Director/writer Jon Favreau has returned to independent comedy with heart and passion. Without question, every syllable, every frame, and every musical note of Chef feels like a recipe conjured up by Favreau composed of his favorite ingredients. In keeping with that theme, Chef doesn’t deliver one flavor profile, but several, as Favreau navigates between high-brow humor, low-brow humor, and deep character development. The result is a touching, and often laugh out loud funny story of a man trying to connect with his son, while also reminding himself of a passion he knows he has lost. On the whole, Favreau successfully accomplishes what he set out do—entertain while relaying a topic clearly personal to him, being the person you want to be, through the medium of the culinary arts.
Broadcasts of people making, describing, and consuming food have an incredibly difficult obstacle to overcome. Their purpose is to make audiences believe that a sensation of absolute deliciousness exists in food which, in that moment, is impossible for them to experience. An aspect of Chef that could easily be overlooked is Favreau’s ability to portray the creation, and tasting, of his culinary concoctions with not only incredible accuracy, but also a passion that will undoubtedly leave patrons with their mouths watering, and quickly seeking out the nearest location of a Cuban sandwich.
Favreau also wisely surrounds himself with fantastic talent on screen. In particular, John Leguizamo plays Carl Casper’s (Favreau) unflappably optimistic and loyal friend, offering a constant ray of sunshine to the chef’s melancholy state. Furthermore, young actor Emjay Anthony more than holds his own as Casper’s son, Percy, a boy who has unwavering love for his father, and desperately wants to be a part of his world. Anthony portrays Percy with a refreshing sense of honesty, and breaks free of the archetype of boy in a strained relationship with a parent, replacing typical awkwardness with genuine love and in many instances, a remarkable comedic talent.

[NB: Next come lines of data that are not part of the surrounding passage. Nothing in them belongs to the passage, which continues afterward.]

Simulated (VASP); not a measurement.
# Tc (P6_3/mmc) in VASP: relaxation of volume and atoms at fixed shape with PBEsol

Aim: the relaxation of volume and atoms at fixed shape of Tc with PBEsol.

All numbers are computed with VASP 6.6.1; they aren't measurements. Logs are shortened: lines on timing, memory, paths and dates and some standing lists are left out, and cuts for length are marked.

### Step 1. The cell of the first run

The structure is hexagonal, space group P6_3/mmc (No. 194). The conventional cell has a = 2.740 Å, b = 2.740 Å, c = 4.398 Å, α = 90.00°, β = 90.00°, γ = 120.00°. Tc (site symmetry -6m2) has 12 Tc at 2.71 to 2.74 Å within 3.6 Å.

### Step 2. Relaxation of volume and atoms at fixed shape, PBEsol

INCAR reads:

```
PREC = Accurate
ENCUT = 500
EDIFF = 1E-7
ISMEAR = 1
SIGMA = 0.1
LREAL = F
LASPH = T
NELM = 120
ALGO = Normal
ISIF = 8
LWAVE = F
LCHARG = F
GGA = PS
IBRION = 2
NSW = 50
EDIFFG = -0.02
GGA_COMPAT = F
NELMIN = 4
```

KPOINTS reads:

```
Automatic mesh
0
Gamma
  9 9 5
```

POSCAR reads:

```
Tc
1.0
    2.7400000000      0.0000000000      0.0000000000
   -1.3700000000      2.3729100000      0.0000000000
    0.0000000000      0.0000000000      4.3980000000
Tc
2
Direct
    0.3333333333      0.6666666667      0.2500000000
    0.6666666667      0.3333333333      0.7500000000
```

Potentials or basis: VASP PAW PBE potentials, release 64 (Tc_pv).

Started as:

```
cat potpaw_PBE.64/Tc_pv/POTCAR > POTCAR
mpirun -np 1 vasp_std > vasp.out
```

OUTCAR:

Chef ultimately falters in its pacing, by both extending certain sequences too long as well failing to applying some leveling to the overall tone. Certain jokes and interactions continue on far too long, to the point of either awkwardness, or worse, a major distraction and detraction from the overall narrative. In other instances, Favreau appears to be trying to juggling too many themes and messages at the same, and simply can not find the space in his two-hour long film to wrap up all the loose ends and character story arcs. To use an flying narrative, audiences may begin to wonder when the plane is going to begin its descent, only to find they are suddenly ground, coming to a bumpy stop. Chef, as such, ends unusually abruptly, and perhaps a little too neatly, making the conclusion feel rushed and somewhat out of place.
For its faults, Chef does provide some wonderful moments of comedic entertainment, and while Favreau may have gotten a little too caught up in the details, he does make those details shine bright.